Bonhomie of a Bohemian

Shahnoor Wahid
4 Min Read

 

It sounds more like a modern day fairytale, because there is no example, past and present, of a president of a country living the life of a simple peasant with no bodyguards. Imagine a president who is not having the most expensive champagne and caviar for dinner and not sleeping on a king’s bed in a royal palace.

But it’s all true, as epitomized by none but Uruguay’s José Mujica, who breathed his last two days back, as the “poorest president” in the world. Nicknamed ‘Pepe’, Mujica died at the age of 89 after governing Uruguayan as its president from 2010 to 2015.

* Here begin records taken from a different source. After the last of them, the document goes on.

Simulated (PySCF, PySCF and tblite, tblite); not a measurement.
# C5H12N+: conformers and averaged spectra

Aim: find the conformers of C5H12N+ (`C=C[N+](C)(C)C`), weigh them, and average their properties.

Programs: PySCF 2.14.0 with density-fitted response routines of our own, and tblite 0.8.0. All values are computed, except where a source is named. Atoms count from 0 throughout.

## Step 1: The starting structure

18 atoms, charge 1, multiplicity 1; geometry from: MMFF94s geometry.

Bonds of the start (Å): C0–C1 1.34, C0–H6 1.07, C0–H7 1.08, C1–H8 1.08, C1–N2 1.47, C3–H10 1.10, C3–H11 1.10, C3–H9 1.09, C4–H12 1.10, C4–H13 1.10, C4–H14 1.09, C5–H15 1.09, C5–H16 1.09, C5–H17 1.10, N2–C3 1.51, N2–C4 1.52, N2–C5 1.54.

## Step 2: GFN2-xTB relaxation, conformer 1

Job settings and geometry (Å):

No one in this part of the world usually show much interest in what’s happening in the far-off land known as Uruguayan. But when photos of a country’s president working in an agricultural land growing radish or carrots and living in a simple hut started to appear in media, everyone sat back and read the whole story. It sounded strange and not real at all. In this era of bulletproof limousines and high-tech security gadgets surrounding presidents, this man’s refusal to use any of them raised eyebrows. Was it a publicity stunt? A cheap way to become popular? No. It was not. Mujica was above publicity and popularity. He was popular before he knew it.

According to BBC, “Mujica became a well-known political figure in Latin America and beyond. His global popularity is unusual for a president of Uruguay, a country with just 3.4 million inhabitants where his legacy has also generated some controversy.

In the 1960s, he helped set up the Tupamaros National Liberation Movement (MLN-T), a leftist urban guerrilla group.  Influenced by the Cuban revolution and international socialism, the MLN-T launched a campaign of clandestine resistance against the Uruguayan government, which at the time was constitutional and democratic, although the left accused it of being increasingly authoritarian.

During this period, Mujica was captured four times. On one of those occasions, in 1970, he was shot six times and nearly died.

He escaped from prison twice, on one occasion through a tunnel with 105 other MLN-T prisoners, in one of the largest escapes in Uruguayan prison history.

When the Uruguayan military staged a coup in 1973, they included him in a group of “nine hostages” who they threatened to kill if the guerrillas continued their attacks.

During the more than 14 years he spent in prison during the 1970s and 1980s, he was tortured and spent most of that time in harsh conditions and isolation, until he was freed in 1985 when Uruguay returned to democracy.

The day he was freed was his happiest memory, he says: “Becoming president was insignificant compared to that.”

He was asked during his tenure as the president, “So what it is that catches the world’s attention? He replied: “That I live with very little, a simple house, that I drive around in an old car? Then this world is crazy because it’s surprised by [what is] normal,” he reflected before leaving office.